In southern Lebanon, the Iran-backed terrorist group Hizballah has at least 150,000 missiles—on the whole more powerful and sophisticated than those used by Hamas—pointed at Israel, along with well-trained troops prepared to make cross-border raids and defend against any counterattack by the IDF. And that’s not to mention its troops and military installations in Syria, or the network of global criminal enterprises that funds its war-making abilities. The Shiite organization is also vulnerable, however, and Danny Citrinowicz argues that the U.S. and its allies can take advantage of that:
Over the course of the past few years, Hizballah saw its popularity in Lebanon increasingly wane, [especially] following the Beirut blast in August 2020—even among segments of the local Shiite population. Hizballah’s draconian grip on the country’s failing political system has pitted the Lebanese against it. They have rightfully blamed the group for the abysmal state of affairs in the country, including an unprecedented economic crisis.
Hizballah itself is feeling the economic pinch because of effective international sanctions against Iran—the group’s primary financial backer—as well as the fact that the nearly decade-long Syria war drained Iran’s coffers. As a result of financial problems and its diminished credibility, the group is finding it very difficult to maintain its grip on power.

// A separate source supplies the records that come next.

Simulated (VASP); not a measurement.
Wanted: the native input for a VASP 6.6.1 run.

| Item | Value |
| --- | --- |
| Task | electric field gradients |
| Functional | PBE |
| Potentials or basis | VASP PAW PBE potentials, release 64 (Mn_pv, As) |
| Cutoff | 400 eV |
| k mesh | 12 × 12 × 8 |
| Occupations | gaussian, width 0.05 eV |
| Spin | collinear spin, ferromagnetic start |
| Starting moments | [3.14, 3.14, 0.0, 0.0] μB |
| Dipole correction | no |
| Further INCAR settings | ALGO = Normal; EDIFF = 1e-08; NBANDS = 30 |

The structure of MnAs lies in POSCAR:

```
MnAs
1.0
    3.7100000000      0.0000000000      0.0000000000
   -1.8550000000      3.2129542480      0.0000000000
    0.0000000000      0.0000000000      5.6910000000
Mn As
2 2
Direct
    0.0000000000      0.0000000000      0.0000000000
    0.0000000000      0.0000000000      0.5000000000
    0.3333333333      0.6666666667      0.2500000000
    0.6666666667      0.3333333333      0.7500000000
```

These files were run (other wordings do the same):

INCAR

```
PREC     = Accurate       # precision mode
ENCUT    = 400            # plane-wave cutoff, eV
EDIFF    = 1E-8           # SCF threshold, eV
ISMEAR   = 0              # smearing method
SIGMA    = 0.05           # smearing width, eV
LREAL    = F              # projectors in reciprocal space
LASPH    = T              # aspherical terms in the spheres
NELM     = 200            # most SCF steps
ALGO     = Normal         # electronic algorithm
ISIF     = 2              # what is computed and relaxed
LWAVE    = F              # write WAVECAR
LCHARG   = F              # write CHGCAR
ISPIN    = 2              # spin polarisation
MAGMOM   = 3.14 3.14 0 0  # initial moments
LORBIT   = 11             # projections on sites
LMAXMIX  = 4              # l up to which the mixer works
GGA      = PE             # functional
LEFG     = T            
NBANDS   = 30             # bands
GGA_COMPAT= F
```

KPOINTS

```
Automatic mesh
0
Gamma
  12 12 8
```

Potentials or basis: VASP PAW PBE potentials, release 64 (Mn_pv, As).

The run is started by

Several countries around the world have already designated Hizballah as a terrorist organization due to its track record of committing acts of terror worldwide. . . . Most measures countries have taken against Hizballah, [however], have been directed at the group’s operations in Lebanon. Internationally, while there are attempts to thwart terrorist attacks, there is very little action taken to combat the group’s illicit and criminal activities.
Therefore, it is important to step up international efforts to combat [these] illicit activities around the world. This is the opportune time to go after the group.